Sunday, September 13, 2009

What Is a Moment?


Because time is relative, as Einstein showed, how can we really know what a day is?

How can we really know what an hour is, a minute, a second?

We can turn to clocks and calendars and star charts for objective answers, but they can't tell us what a year is in relation to our lives.

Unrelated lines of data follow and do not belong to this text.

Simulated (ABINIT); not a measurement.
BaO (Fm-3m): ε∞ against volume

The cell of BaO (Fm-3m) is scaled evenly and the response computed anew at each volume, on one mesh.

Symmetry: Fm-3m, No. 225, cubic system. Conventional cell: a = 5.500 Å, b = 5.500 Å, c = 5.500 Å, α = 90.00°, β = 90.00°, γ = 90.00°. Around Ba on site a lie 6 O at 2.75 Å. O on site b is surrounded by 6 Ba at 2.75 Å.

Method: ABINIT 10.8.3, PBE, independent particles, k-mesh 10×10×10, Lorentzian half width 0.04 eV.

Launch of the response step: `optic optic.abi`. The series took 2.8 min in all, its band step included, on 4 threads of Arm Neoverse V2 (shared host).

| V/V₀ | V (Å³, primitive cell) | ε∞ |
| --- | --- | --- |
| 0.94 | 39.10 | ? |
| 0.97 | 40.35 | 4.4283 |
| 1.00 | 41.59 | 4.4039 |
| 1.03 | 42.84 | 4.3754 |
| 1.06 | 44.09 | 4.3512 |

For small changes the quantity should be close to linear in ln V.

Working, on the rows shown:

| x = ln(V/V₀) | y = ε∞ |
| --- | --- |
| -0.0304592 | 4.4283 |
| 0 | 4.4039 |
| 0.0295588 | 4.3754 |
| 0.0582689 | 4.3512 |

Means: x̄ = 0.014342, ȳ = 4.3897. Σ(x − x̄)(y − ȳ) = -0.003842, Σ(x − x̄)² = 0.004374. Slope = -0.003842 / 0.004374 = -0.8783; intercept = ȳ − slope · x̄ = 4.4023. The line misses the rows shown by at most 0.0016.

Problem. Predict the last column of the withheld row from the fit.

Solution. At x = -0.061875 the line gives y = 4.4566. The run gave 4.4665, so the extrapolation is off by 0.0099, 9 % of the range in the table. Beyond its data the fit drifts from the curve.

Not when every moment is different.

3 comments:

Dr. Mike said...

Dear Petronius,

I used to climb to where the Latin texts were shelved, on the top floor of a very tall building appropriately called Acres of Books. Shuttered in that stifling room, with dust baking in the light of a lone sealed window during a particularly humid summer day, I rummaged among the books to find what had been forbidden and not taught in school. In this way I discovered a school edition of your “Cena Timalcionis,” a chapter from that much maligned “Satyricon” which the Catholic Church during the middle ages had condemned and tried to destroy. Only fragments survived, including this portion, thanks to horny monks who must have hidden it for their own private pleasures. Swaying far above that conservative German city, with its beer gardens, its pretzel and sausage factories, I tallied up my money and bought that brown, scholarly edition of your work.

At home, I slowly translated the tale about two gay boys who found a free meal at a rich aristocrat’s banquet. Surrounded by male and female slaves, thick-headed body builders, arrogant soldiers, wealthy women heavily adorned with gold and jewels, platters of exotic food, buckets of wine, pots of urine and shit, all embalmed by incense and perfumes from Arabia, suddenly the room was silenced as the lord and master rose from his reclined position to recite a very badly written poem.

“So that’s what poetry readings are like!” I yelped. And ever since then I have ventured from one reading to another, hoping to find Trimalchio’s banquet of grotesque gluttony and decadent women, only to encounter respectfully attentive listeners and bewildered students tuning up the sound system. Here in Arkansas, Slams have all but vanished. The venue that housed them in town had a kitchen fire and the building was condemned, then shuttered up. And in Cincinnati, Ohio, Acres of Books was razed to the ground, replaced by a parking lot.

Regretfully,




Dr. Mike
[Disposable Prose Poem September 13, 2009]

HK Stewart said...

Dr. M:

The irony, if there is one, is that change is eternal, and eternity is the absence of time.

How does that work?

Thanks for this and your recent additions. I'm really loving on your poems, man.

H. K.

Dr. Mike said...

Tis paradox is quite true: "The irony, if there is one, is that change is eternal, and eternity is the absence of time" Thank for reminding me, H. K.